Treasury has moved to clarify several issues around the accountants’ licence replacing the self-managed super fund (SMSF) exemption, saying there still seems to be widespread confusion about some aspects of how it will work.
Addressing the SMSF Professionals’ Association of Australia conference in Melbourne, Bede Fraser, acting adviser with the shared services project at the Department of the Treasury, stressed there will be transitional arrangements in place for three years from the 1 July 2013 implementation during which the existing exemption will still apply.
“One of the reforms we’ve adopted is if a licensee doesn’t handle client monies, they can supply an annual compliance certificate rather than an annual audit of financial statements,” Fraser said.
This will mean significant cost savings for practitioners, he added.
The new full licensing regime will ensure accountants are subject to conducting business with clients under Future of Financial Advice provisions, such as the best interests duty.

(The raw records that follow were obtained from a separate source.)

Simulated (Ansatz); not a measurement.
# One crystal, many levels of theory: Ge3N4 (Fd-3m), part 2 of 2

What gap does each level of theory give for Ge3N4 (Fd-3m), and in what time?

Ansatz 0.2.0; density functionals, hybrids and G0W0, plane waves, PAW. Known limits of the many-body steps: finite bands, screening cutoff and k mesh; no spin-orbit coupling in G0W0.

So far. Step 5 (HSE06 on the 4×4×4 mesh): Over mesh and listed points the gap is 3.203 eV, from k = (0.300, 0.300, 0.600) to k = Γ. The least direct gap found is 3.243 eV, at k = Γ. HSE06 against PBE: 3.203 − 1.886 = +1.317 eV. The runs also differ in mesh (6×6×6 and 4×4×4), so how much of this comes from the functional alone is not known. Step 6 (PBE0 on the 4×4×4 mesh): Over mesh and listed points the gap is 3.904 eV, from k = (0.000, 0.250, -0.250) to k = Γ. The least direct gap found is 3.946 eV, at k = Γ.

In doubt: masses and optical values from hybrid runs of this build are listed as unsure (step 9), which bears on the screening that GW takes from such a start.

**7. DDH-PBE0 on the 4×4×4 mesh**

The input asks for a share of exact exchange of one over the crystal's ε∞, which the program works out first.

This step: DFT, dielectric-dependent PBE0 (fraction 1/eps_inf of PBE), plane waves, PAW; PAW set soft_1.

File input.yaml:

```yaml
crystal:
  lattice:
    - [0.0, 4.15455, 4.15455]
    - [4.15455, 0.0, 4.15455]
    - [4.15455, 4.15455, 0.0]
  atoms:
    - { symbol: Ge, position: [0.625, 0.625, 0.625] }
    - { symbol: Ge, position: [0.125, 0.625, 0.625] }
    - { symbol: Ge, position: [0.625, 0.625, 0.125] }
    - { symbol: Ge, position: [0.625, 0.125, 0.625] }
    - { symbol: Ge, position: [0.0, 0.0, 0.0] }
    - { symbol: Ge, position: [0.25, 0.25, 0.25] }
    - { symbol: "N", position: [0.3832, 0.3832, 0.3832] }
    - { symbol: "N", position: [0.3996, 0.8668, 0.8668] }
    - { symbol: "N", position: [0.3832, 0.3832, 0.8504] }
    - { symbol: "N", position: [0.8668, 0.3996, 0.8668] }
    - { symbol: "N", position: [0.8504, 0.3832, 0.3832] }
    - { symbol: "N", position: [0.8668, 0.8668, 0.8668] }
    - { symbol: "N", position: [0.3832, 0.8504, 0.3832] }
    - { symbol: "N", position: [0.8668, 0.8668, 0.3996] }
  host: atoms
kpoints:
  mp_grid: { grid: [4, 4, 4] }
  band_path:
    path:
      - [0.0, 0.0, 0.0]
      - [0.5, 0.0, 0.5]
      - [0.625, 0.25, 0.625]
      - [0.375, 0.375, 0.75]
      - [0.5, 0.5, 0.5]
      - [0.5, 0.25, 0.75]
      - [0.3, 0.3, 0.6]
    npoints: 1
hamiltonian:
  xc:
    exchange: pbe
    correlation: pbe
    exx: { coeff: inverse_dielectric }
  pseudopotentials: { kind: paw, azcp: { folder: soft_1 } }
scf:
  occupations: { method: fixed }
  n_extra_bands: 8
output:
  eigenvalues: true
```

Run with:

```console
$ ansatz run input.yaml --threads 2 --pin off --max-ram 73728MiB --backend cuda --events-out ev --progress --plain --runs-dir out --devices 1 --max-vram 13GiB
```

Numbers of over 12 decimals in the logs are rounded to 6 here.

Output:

The regime should also provide additional protection to providers and establish a level playing field for advice providers so that they operate under the same framework, Fraser said.
“There will also be benefits to advisers themselves: the limited licensees will be able to provide a range of services that they can’t under the current accountants’ exemption [and] there will be lower compliance costs if they don’t handle client money,” he added.
There will also be improved outcomes for investors in terms of greater protections and greater access to advice, Fraser said.